The last important thing that makes Sekigahara tick is the geographical layout. The game revolves around 9 castles on the board; Tokugawa starts with 5, Ishida with 4. Both players start with strong bases on opposite sides of the board, and isolated castles strung out in enemy territory. Both sides need to be super-aggressive about taking out the opponent’s armies that start in their territory and consolidating control over castles. Both sides face tough choices about how to balance aggression between marching on their opponent’s core areas (and relieving pressure on their far-flung outposts) against leaving enough troops behind to clean up their own backfield. Both sides face a huge amount of pressure to take the battle to the enemy, which is great and keeps the game dynamic and moving.

The designer’s notes to the game – which are recommended reading if you want to understand what Matthew Calkins has done here – talks about how important personal loyalty was to this conflict, and how the game was designed with that idea at the core. I think Sekigahara does a great job of both capturing something important and interesting about the period and conflict, and bringing it to the tabletop in an elegant, highly-playable, compelling package.


Nightfighter is a new game from GMT Games and Lee Brimmicombe-Wood, the folks who brought us the entertaining but rather over-complicated The Burning Blue and Downtown. It covers primarily Bomber Command’s night campaign against German cities, although scenarios from many different campaigns (including the Pacific) are included. For players who were intrigued by Brimmicombe-Wood’s previous games but daunted by the complexity, the good news here is that Nightfighter is highly playable with only a dozen pages of well-presented and intuitive rules to get started. I realize that even 12 pages may sounds daunting in some contexts, but it’s not – I can generally teach players and have them up in running in just a few minutes.

Nightfighter is unusual in that it is a game for one and a half players. One player plays the night fighters, trying to find and shoot down the bombers in the dark. The other half a player plays the bombers. The game is single-blind, in that the bomber player has a map behind a screen with all the pieces on it and makes information available to the night fighter player as his radar and searchlight searches do their thing. While the night fighter player decides on his search strategy, the bomber player has essentially no meaningful game decisions. He is there so that the night fighter player can experience a thematic game, and will have fun in proportion to how much he enjoys his privileged position of watching the night fighter player struggle with the problem he knows the answer to.
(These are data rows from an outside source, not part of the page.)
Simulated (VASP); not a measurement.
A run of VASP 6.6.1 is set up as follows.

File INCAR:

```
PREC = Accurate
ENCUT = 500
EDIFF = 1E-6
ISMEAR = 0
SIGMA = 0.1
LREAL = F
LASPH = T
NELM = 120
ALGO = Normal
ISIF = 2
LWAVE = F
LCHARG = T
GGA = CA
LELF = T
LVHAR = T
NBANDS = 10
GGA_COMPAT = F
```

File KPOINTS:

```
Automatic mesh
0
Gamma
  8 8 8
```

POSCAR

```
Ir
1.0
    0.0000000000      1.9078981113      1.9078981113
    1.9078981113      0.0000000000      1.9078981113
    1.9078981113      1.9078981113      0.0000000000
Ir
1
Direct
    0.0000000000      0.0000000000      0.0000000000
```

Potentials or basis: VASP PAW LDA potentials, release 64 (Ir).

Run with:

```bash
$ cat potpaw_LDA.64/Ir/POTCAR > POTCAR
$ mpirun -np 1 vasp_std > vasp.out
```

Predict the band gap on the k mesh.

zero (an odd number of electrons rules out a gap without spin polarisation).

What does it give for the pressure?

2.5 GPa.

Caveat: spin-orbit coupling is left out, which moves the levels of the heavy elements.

The good news here is that the game plays very quickly – a single match can be done in 20 minutes even for new players. The bomber player enters bombers. The fighter tries to track them with a rather clever and fast-playing system for radar searches, and then vector the night fighter to shoot them down. It’s nicely evocative and plays quickly. The bomber player then gets to turn it around and play the fighters. If it helps, think of it as a two-player I go-you go wargame where the turns take about 20 minutes. Or you can just accept that it is what it is, and that it works.

The thing about Nightfighter that may trip people up, and which I think the game could do more to help make clear, is that what I’ve just described is not actually where the game is. A single scenario of night fighters vs. bombers is not really going to be all that satisfying – not even if you play twice and switch sides, and especially not for many of the earlier scenarios. After the brief initial thrill of discovery, the search techniques are clever but just not all that complicated, and once you’ve seen a given configuration of radar, searchlights, and bomber and fighter tactics, the replay value of any given game configuration is likely to be basically zero. It also doesn’t help that scenario difficulty is not always well-calibrated. My favorite scenario to introduce new players with is #3, The Kammhuber Line, because it’s the first to contain a minimally sophisticated defense network of a fighter, radar, and searchlights and so have a little bit of texture. But even though it’s rated as “normal” difficulty, it’s almost impossible for the night fighter player to lose unless he gets outrageously unlucky and gets shot down by bomber defensive fire.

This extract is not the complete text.